Ideas achieve the status of heresies in Christian tradition because they are thought by the Church to be wrong rather than right teaching, or 'doctrine'. A heretic is a baptized person who obstinately denies or doubts a truth which the Church teaches must be believed because it is part of the one, divinely revealed, and catholic (that is, universally valid) Christian faith. (1)
Heretical beliefs stand in opposition to orthodox beliefs and produce division within the church at the very points where the church should be unified. Though some believe that "beliefs" are irrelevant to Christian identity, history suggests otherwise:
But there is a very good and positive reason why Christianity has been so concerned about orthodoxy, or right belief. From its very beginnings, Christianity said that neither your race, nor your sex, nor your social class, nor your age could ever be a bar to full membership of Christ's body, the Church. Anyone could be a Christian... This was radical stuff. What, though, was left to mark a Christian out from a non-Christian? The answer was: your faith - what you believed in, as embodied in your practices and confessed with your lips... That's why heresy was a matter to be taken seriously, because it called those convictions into question. It threatened a crucial thing that bound the Church together and made Christians Christians. (1-2)
Though our modern culture often assumes a negative connotation to the label, the truth is much less dramatic. Heretics generally mean well. What we now consider heretical beliefs were almost always offered in the name of maintaining theological or philosophical integrity, that is, in the name of preserving orthodoxy.[1] But good intentions are no guarantee of good results. Heretical teaching fails because it either says too much (removing all mystery by explaining what cannot be explained) or doesn't go far enough (failing to maintain the full radicalness of orthodox Christianity and replacing it with a more common-sense solution).

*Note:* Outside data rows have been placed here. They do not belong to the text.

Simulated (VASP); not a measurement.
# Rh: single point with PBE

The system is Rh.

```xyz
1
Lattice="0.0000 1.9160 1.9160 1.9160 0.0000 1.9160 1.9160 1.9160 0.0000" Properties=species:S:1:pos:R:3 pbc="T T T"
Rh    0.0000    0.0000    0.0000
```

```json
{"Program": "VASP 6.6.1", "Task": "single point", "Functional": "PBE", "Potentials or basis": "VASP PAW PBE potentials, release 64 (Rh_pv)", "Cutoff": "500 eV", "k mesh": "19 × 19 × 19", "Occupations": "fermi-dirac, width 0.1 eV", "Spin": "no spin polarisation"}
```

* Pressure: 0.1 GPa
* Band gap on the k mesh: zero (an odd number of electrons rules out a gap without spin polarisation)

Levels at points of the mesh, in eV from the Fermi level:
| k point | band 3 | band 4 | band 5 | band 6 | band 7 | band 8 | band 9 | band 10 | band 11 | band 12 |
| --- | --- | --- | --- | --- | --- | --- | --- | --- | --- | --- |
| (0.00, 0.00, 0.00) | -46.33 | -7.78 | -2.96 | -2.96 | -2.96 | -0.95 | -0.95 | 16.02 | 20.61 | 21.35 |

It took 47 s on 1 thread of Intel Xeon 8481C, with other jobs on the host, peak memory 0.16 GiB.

If heresy is guilty of saying too much or not going far enough, the challenge of orthodoxy is great: "When all is said and done orthodoxy is the hard discipline of learning to say what needs to be said and no more" (x). Consequently, "Orthodoxy shows why what we believe cannot be explained but can only be prayed" (x). Orthodoxy is worship. It is the best human expression of divine mysteries. It attempts to preserve the mystery while simultaneously refusing to explain it away. Thus, orthodox belief is not "some sort of easy way out of intellectual hard work; heresy is more often the easier option" (7).
Arianism
Orthodox Christian teaching holds that Jesus was fully human and fully divine. Arianism denied the full deity of Jesus. It taught that Jesus was fully human, but not fully God. Arius' problem arose in attempting to defend the sovereignty of God. How could God in all God's fullness became a man? Arius feared that failing to distinguish the divinity of the Father from the divinity of the Son would demand that the limitations of the incarnate Son would necessarily have to be ascribed to the Father.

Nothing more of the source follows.